Archive: The 2008 Campaign, Part II: The Campaign Eats Everything In Its Path

In 2008, I went to Denver to work for the Obama campaign. Below is the second of two reports that I sent to California, describing the experience.

Fellow Citizens —

Colorado revels in an unexpected grace. It is an article of faith hereabouts that the first snow falls on Halloween, but we’re on the 30th, and high summer caresses the land.  The trees have turned, the lowland palette is yellow aspen and fading orange oaks, but the temp is a balmy mid-70s and the breeze feels like 900-thread thrice-washed Egyptian cotton on your skin.

I spent Tuesday in Five Points.  The routine is established – go by the office, chat a bit, grab a canvass packet and hit the streets.  As we get closer to E-Day, you can feel the energy rising. The best stop of the day was the last.  When an older African-American man answered the door, I thought it was a lock.  Instead, and he read me the riot act. “Don’t you have anything better to do?  You don’t see me flying to California to knock on your door.”    Or this exchange:

William P:  “I might vote for Obama, but only because he’s black.”

Me:  “By the logic, I should vote for McCain, since I’m white.”

William P: “That’s not it. I want Obama to win so that six months from now, the black community will see how a black Democrat will screw them just as bad as the white ones do.”

Oh, we had a time, volleying back and forth on abortion, Israel and Bill Clinton as the sun went down.  These are the good moments, canvassing, when an unexpected or lively encounter brightens up what has already become routine.  And there are the times that you actually help, too, sorting out a ballot that would not have otherwise been cast.  Beyond that, there is a lot of walking along sidewalks covered in fallen leaves which, for an ex-Michigan boy, feels like home.


Chapter 1:   Focusing

Colorado Springs is known mainly for the Air Force Academy, but it was also a cradle of the Christian Identity Movement. The FBI once referred to them as “the nation’s most dangerous hate group” for their belief that that non-Caucasian peoples did not have souls.  Currently, it is home to 21-year-old Kristi Burton, who put Prop 48 on the Colorado state ballot, affirming that personhood begins at conception. Similar bills were proposed in four other states, but only in Colorado did it receive enough signatures to make the ballot. In the latest polls, it is failing 51 to 36, but you never can tell.  With this history in mind, it was starting to feel like an expedition to the Mystery Spot with Bibles and sharpshooters.

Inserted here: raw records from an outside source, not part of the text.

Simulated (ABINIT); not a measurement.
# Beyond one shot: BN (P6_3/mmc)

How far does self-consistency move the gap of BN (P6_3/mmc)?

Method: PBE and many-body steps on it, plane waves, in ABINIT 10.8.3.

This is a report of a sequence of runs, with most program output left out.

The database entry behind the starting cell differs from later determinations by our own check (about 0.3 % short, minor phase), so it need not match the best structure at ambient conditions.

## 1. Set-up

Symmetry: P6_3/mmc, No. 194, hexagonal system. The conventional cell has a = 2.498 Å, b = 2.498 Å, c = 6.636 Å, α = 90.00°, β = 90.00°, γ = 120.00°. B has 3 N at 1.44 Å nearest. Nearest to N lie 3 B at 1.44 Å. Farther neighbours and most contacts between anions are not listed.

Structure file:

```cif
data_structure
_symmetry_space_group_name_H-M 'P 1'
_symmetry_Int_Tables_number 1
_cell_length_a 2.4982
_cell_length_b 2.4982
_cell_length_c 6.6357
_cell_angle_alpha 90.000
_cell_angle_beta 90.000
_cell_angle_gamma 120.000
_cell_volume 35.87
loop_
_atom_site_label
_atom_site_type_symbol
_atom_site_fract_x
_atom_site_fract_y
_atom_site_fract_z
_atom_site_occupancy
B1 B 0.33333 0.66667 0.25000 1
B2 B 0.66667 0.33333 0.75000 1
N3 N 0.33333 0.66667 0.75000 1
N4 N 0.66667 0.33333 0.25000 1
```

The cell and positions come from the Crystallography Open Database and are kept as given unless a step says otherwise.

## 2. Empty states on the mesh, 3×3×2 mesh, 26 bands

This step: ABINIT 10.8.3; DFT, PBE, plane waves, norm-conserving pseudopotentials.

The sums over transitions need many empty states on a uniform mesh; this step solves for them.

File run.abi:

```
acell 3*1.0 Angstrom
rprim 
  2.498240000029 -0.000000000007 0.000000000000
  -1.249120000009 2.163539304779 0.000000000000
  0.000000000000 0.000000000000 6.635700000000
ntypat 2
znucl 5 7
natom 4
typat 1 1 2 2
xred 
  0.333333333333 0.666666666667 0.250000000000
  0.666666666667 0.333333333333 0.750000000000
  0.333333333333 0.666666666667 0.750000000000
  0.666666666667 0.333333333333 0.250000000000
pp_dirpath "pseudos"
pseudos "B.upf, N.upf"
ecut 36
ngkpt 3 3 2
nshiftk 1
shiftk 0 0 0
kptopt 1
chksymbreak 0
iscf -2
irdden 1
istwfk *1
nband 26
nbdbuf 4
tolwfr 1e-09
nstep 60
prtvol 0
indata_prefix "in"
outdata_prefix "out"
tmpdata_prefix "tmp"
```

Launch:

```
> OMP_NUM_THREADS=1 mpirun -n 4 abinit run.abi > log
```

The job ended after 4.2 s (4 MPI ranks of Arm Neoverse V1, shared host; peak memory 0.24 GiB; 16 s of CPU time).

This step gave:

Jacob and I rolled down Hwy 25 in my silver econo-rental, mountains to the sides, valley foliage straight out of the Hudson River School. We were almost there when we spotted the road sign: Focus On The Family Welcome Center. Moments later, we roll into a low-slung office park overlooking a mall.  Pull up next to a red Honda with a “Palin Power” bumper sticker.  Enemy territory, at last.

So, these two Jewish liberals from San Francisco walk up to a Christian Conservative headquarters and…  No alarms, no divine retribution, nada.  Three well-fed androids at battle stations behind a reception desk with stamped-on smiles.  A friendly greeting, an invitation to walk around, so we walk.  Their center is like an upscale Midwest furniture store without much furniture in it.  Or, perhaps, a cheap replica of a Library Of Congress exhibit, given all the faux marble (it’s real at the LoC) and Founding-Father-With-A-Quill-Pen lettering on their wall posters. Their design runs toward the straightforward and distinguished – timelines, maps with pins, rows of framed oil paintings. Nothing extreme, nothing overtly ticky-tacky.  Even the models of people-before-birth were not extreme enough to make you want to return with a megaphone, or a fire extinguisher.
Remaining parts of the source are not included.